When a US company wants to hire someone from outside of the United States for a technical position, they need to file an application to United States government to get a green card or visa for the foreign applicant. To show equity for US and non-US employees, the companies need to state how much they are willing to pay for employees when they submit a visa or green card application. At the meantime, they need to provide the average amount, which named “prevailing wage,” an employee with similar skills and background typically gets paid for the same position.

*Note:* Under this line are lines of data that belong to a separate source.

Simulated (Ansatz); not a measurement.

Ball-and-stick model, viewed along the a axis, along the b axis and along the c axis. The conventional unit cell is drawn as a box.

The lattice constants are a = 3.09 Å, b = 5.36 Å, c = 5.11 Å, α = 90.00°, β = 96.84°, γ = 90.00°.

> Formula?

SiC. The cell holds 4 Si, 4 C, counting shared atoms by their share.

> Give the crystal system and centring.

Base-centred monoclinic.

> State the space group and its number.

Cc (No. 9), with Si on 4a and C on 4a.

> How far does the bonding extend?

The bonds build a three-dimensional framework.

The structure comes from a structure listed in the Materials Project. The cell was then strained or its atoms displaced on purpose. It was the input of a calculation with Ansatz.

The difference between paid wage and prevailing wage could represent whether US companies are willing to pay more salary to non-US employees. More pay for the potential foreign employees will be attractive.
For different area and job, the salary could show different, figure out the relationship between salary, area and position could helpful for non-US employees to choosing employment in the US.
The raw data contains 167,278 records from the Lobar Condition Applications the permanent resident applications from 2008 to 2015. The VISA class concludes five different types: “green card”, “H-1B”, “H-1B1 Chile”, “H- 1B1 Singapore” and “E-3 Australia”. For this project, I select “H-1B” VISA class for analysis. In this case, the data contains 154,497 records which VISA class is all H-1B. The original data was compiled by the US Department of Labor’s Office of Foreign Labor Certification.
First, we need to load our data.
Let’s check the basic information for this data.
## Observations: 167,212
## Variables: 13
## $ CASE_STATUS <chr> "denied", "denied", "certified", "ce...
## $ CASE_RECEIVED_DATE <chr> "3/19/2015", "9/16/2014", "9/3/2014"...
## $ DECISION_DATE <chr> "3/19/2015", "9/23/2014", "9/9/2014"...
## $ EMPLOYER_NAME <chr> "SAN FRANCISCO STATE UNIVERSITY", "S...
## $ JOB_TITLE <chr> "Assistant Professor of Marketing", ...
## $ WORK_CITY <chr> "SAN FRANCISCO", "PORTLAND", "CHARLO...
## $ PREVAILING_WAGE_SOC_TITLE <chr> "Business Teachers, Postsecondary", ...
## $ WORK_STATE <chr> "California", "Oregon", "North Carol...
## $ FULL_TIME_POSITION_Y_N <chr> "NA", "y", "y", "y", "y", "n", "y", ...
## $ VISA_CLASS <chr> "greencard", "E-3 Australian", "H-1B...
## $ PREVAILING_WAGE_PER_YEAR <dbl> NA, NA, 27934.0, 36720.0, 40450.0, 4...
## $ PAID_WAGE_PER_YEAR <dbl> 91440.00, 170000.00, 77952.00, 36720...
## $ JOB_TITLE_SUBGROUP <chr> "assistant professor", "software eng...
We know we have 13 variables and 167,212 entries.
Using bar plot to show the order.We could check following bar plot. Figure 1. The VISA counts in different stats(histogram).
Now, we map these data on U.S map. Figures 2. The VISA counts in different states(map).
From these two plots, we could find the job amount for each state is quite different. So, we could Sort these states as five different areas. The six areas are West, Midwest, Southwest, Southeast, Northeast, and Other. For other area, it contains contains Hawaii, Puerto Rico, Virgin Islands, Guam, Northern Mariana Islands, and Palau.
Table1
Basic count information for different area.
Now, we could check the same statistics for different Job Titles.
Let’s check the bar plot for for Job amount for different Job Title Subgroup. Figure3. The VISA counts for different job subgroup.
Table2
The counts and percentage information for different Job Title Subgroup.
In this project, my data size is 154,497, according to AREA, I could split the data into six different parts which are West, Midwest, Southwest, Northeast and other. For OTHER AREA, it contains Hawaii, Puerto, Rico, Virgin Islands, Guam, Northern Mariana Island and Palau. The sample size for OTHER AREA is 482, and the percentages is 0.312%. Because the amounts and percentage are small, also the locations in other AREA is not very common for non-US employees. I do not consider OTHER AREA in this project.
For this project, I will focus on two variables.
Before I start data analysis, I want to point out one issue which this data set might have. The sample size for this project is large. In this situation, one problem will be statistical and practical significance. The difference between a sample statistic and hypothesized value is statistically significant if a hypothesis test indicates it is too unlikely to have occurred by chance. For large sample size, will cause all p-values suggest us to reject the hypothesis. So, the first thing for this project should be decreasing the sample size. I use power analysis to calculate the sample size I need to use for this paper.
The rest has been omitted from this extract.